Convert Sorted Array to Binary Search Tree

LeetCode 108 Convert Sorted Array to Binary Search Tree

My solution is too long compared with the official solution. I wonder why it does not work. I tried to “print(root1.val)”, but the result is None. Any comment on my thinking process is welcome (Either modifying my code or telling me why I should not do the code)

def sortedArrayToBST_with_root(nums, root):
    n = len(nums)
    #if not nums:
    if n == 0:
        root = Node(None)
#        return
    elif n == 1:
        root = Node(None)
        root.val = nums[0]
#        return
    elif n == 2:
        root = Node(None)
        root.val = nums[1]
        root.left = Node(nums[0])
#        return
    else:
        mid = (n-1)//2
        root = Node(nums[mid])
        nums_left_half = nums[:mid]
        nums_right_half = nums[(mid+1):]
        root.left = Node(None)
        root.right = Node(None)
        sortedArrayToBST_with_root(nums_left_half, root.left)
        sortedArrayToBST_with_root(nums_right_half, root.right)

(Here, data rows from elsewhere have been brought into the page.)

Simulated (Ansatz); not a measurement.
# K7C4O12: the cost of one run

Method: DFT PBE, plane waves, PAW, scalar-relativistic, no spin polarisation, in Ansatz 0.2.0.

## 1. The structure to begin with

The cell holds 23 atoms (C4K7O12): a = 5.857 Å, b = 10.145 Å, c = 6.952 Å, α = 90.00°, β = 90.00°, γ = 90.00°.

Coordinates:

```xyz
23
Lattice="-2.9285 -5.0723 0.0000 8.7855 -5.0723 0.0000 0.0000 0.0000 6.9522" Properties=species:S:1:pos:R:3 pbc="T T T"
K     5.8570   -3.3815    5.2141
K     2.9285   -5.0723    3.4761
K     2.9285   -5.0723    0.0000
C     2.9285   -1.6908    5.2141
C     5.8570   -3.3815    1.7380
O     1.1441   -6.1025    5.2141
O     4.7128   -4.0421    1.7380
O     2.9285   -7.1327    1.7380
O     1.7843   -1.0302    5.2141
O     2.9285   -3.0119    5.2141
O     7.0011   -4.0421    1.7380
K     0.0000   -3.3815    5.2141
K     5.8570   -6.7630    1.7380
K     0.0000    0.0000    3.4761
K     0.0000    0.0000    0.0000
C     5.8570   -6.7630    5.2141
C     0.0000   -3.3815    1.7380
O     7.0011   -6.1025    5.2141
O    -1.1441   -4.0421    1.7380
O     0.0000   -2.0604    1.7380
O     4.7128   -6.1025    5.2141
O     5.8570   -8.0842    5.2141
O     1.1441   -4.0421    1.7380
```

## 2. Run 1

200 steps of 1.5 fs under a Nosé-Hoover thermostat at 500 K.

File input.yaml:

def sortedArrayToBST(nums):
    root = Node(None)
    sortedArrayToBST_with_root(nums, root)
    return root
    
nums = [-10,-3,0,5,9]
root1 = sortedArrayToBST(nums)
print(root1.val)

I don’t see your definition of the Node class. I’m assuming it has a
left, right abd value, and an __init__(self,value) initialiser.

Your code…

def sortedArrayToBST_with_root(nums, root):

You’re passing in the root, which you made in sortedArrayToBST(). So
everywhere you assign to root in this function discards the original
node passed to the function. Because of this, all your tree building is
done to a new root node, and the original is unchanged. So since it
starts with a value of None, it stays that way.

    n = len(nums)
    #if not nums:
    if n == 0:
        root = Node(None)

So drop this root= (replace with a pass statement) since root is
already initialised.

#        return
    elif n == 1:
        root = Node(None)

Drop this root= assignment.

        root.val = nums[0]
#        return
    elif n == 2:
        root = Node(None)

Drop this root= assignment.

        root.val = nums[1]
        root.left = Node(nums[0])
#        return
    else:
        mid = (n-1)//2

Are you sure you don’t just want n//2 here?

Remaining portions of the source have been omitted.